Technical writing

Voidly's Active Learning Loop: Growing the Anomaly Training Set with Human-in-the-Loop Annotation

November 27, 2024· 8 min read· AI Analytics

MLVoidlyActive LearningAnnotation

The Voidly ML training data pipeline described how we bootstrapped a labeled dataset from OONI's measurement archive. That gave us 127K labeled examples — enough to train the initial anomaly classifier but not enough to handle the long tail of interference patterns: ISP-specific certificate substitution signatures, country-specific DNS injection fingerprints, and interference methods that postdate the training window. This post describes the active learning loop we built to grow the training set efficiently without burning annotation budget on examples the model already handles well.

Bootstrap labels: OONI agreement flags

OONI's measurement records include a measurement_start_time, a test_name, and a confirmed boolean set by OONI's own pipeline when a block page is matched against their known signature library. We treat confirmed=true as a high-confidence blocked label and measurements where all control comparisons pass as normal. The middle tier — anomaly=true, confirmed=false — is unlabeled at bootstrap.

From 1.66M OONI measurements (the historical corpus), bootstrap labels break down as: 82K confirmed-blocked, 45K confirmed-normal, and 1.49M unlabeled anomalies. The 82K + 45K = 127K labeled set has a 65/35 blocked-to-normal split, which is reasonably balanced for gradient boosted tree training.

One problem with OONI-derived labels: confirmed=true means the block page matched OONI's library, but OONI's library covers only a subset of known block page signatures. Novel or rare block pages produceconfirmed=false even when genuine censorship occurred. The active learning loop is partly designed to surface these edge cases for human review.
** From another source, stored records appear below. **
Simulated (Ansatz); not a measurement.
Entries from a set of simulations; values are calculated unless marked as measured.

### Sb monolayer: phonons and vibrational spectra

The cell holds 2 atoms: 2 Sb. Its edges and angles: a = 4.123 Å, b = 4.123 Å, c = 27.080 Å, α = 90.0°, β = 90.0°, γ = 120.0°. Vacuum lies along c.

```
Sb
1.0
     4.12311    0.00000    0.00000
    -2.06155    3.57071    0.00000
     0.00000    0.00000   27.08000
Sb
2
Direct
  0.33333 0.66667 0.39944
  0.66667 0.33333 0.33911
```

Uncertainty sampling: which examples to annotate

The core idea of uncertainty sampling: take the current model, score every unlabeled example, and annotate the examples the model is most uncertain about. A model that is already confident about an example will not learn much from annotating it — that annotation budget is wasted.

We score uncertainty with the least-confidence heuristic: for an XGBoost binary classifier predicting P(blocked), uncertainty is 1 − |2P − 1|. An example where P = 0.5 has uncertainty 1.0 (maximum); one whereP = 0.05 or P = 0.95 has uncertainty 0.1 (minimum).

# Weekly uncertainty scoring over the unlabeled pool
import pandas as pd
import xgboost as xgb

def score_uncertainty(model: xgb.Booster,
                      unlabeled_df: pd.DataFrame,
                      feature_cols: list[str]) -> pd.DataFrame:
    """
    Returns the unlabeled pool sorted by uncertainty (descending).
    Uncertainty = 1 - |2 * P(blocked) - 1|
    """
    dmatrix = xgb.DMatrix(unlabeled_df[feature_cols])
    p_blocked = model.predict(dmatrix)  # shape (n,), probability of blocked class

    unlabeled_df = unlabeled_df.copy()
    unlabeled_df['p_blocked']   = p_blocked
    unlabeled_df['uncertainty'] = 1.0 - abs(2.0 * p_blocked - 1.0)

    return unlabeled_df.sort_values('uncertainty', ascending=False)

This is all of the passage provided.